And what is more unnerving - his official spokesmen continue to say nothing to the nation, reports Osasu Obayiuwana from Lagos.

At the best of times, coping with the demands of running an ethnically diverse and politically complicated country such as Nigeria is tasking, even for a president in peak physical condition.

 But President Umaru Yar'Adua"s decision to say as little as he can about his health worries, obviously a sensitive personal subject - has done little to reduce anxiety in the Nigerian polity, as commentators continually question his ability to discharge the strenuous functions of his office.

 "Anybody ruling any complex entity like Nigeria should be in the best of luck. It is obvious that this president is not in the best of luck, even he will be the first to admit that,' Nobel Laureate Wole Soyinka recently commented.

Yar'Adua is alleged - as there is no official confirmation of this - to be suffering from long-term kidney problems. His recent decision to go on a two-week holiday from 26 January, at a time that world leaders were brainstorming on how to plot a way out of the global financial crisis at the World Economic Forum in Davos, Switzerland, did little to dispel rumours that his health was failing and he was seeking discreet treatment.
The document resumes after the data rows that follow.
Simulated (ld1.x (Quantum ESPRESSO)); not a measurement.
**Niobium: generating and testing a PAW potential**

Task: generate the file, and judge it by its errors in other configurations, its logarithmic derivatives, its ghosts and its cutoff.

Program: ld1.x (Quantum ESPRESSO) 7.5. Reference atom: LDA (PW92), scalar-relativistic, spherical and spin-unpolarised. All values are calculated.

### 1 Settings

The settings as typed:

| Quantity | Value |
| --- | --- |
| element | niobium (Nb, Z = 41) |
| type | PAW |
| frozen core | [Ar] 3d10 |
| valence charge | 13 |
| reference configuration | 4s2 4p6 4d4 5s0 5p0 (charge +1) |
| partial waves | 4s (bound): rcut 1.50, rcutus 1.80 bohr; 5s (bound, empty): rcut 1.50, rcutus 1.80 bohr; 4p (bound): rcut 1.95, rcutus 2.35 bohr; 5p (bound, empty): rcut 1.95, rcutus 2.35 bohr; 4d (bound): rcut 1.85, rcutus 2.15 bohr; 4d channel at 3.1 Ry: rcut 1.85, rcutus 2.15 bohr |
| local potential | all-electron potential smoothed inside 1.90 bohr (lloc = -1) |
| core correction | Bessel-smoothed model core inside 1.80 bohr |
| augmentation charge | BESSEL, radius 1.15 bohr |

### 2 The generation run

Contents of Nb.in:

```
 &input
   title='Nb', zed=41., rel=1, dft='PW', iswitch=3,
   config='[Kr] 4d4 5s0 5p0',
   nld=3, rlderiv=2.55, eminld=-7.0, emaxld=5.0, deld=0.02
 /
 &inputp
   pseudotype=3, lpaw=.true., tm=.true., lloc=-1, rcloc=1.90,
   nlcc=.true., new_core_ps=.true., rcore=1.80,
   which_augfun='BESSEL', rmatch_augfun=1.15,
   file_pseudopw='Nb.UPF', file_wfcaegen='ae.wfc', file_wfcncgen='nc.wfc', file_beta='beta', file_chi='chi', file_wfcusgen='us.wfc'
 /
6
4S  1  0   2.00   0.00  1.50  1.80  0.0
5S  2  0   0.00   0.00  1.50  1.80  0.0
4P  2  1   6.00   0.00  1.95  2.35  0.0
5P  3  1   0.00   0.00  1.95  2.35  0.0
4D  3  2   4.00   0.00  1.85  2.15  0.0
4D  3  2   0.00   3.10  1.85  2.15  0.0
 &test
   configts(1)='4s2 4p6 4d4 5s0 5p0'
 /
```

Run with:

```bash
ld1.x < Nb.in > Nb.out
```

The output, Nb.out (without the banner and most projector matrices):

Those rumours, however, were not a worry for Segun Adeniyi, Yar'Adua's presidential spokesman, who refused to make any pronouncement on his boss's health.

'I'm not going to react to that story. Whether it is true or false, newspapers can go ahead speculating on the health of Mr President. I won't talk about it,' Adeniyi said.

Nigeria's Business Day newspaper had quoted a special assistant in the presidency as saying aides and ministers were trying to get approval for government business before he left.

Although Yar'Adua made it clear in a statement that all matters normally handled by him will be dealt with by Vice-President Goodluck Jonathan, the capacity in which Jonathan functioned during Yar'Adua's vacation became a matter of fierce debate by parliamentarians and constitutional lawyers.